Astro Boy (2009)

In an origin story that's like Pinocchio meets Frankenstein, Dr. Tenma (voiced by Nicolas Cage), a robotics professor, loses his son, Toby, in a freak energy accident and builds a new kid from scratch: a robot boy with rocket flames that shoot out of his feet and hair molded into a Dennis the Menace cowlick. Astro, as he comes to be known, doesn't just look like Toby; he has the exact same personality (they're both voiced by Freddie Highmore). You could chalk this up to the miracle of robotics — or, perhaps, to the thinness of characterization that marks this jet-propelled update of the Japanese cartoon series, which in 1963 was an early milestone of anime.
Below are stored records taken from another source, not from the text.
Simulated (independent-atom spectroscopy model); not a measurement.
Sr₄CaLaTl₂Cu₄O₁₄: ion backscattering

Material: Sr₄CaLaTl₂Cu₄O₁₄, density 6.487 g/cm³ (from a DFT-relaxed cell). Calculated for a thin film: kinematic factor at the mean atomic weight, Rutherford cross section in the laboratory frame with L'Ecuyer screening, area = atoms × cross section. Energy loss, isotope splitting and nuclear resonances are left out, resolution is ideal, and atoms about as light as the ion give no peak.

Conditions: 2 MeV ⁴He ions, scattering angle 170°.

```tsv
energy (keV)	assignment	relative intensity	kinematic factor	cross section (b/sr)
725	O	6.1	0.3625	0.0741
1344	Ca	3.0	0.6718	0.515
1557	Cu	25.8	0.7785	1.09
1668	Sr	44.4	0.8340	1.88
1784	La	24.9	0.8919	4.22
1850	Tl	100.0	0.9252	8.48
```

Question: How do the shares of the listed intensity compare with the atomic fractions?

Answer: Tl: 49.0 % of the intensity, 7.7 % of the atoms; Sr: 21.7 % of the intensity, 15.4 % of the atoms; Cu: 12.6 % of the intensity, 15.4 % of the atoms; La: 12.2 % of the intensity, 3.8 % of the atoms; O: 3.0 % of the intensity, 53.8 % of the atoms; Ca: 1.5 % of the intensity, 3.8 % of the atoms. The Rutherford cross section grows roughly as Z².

If you're pining for the richness of a Pixar film, or even for the crackerjack comedy of, say, Kung Fu Panda, look elsewhere. Yet the new Astro Boy is a marvelously designed piece of cartoon kinetics, with the pleasing soft colors and rounded-metal tactility of an atomic- age daydream. Astro gets kicked off Metro City, a spaceship that hovers above Earth, and he lands in a scrap heap of robots and meets some wild-child friends. There's a little too much lost-boys-and-girls mopiness, but when Astro becomes a robot gladiator, the movie turns happy demolition derby, and the virtuoso collisions just keep on coming.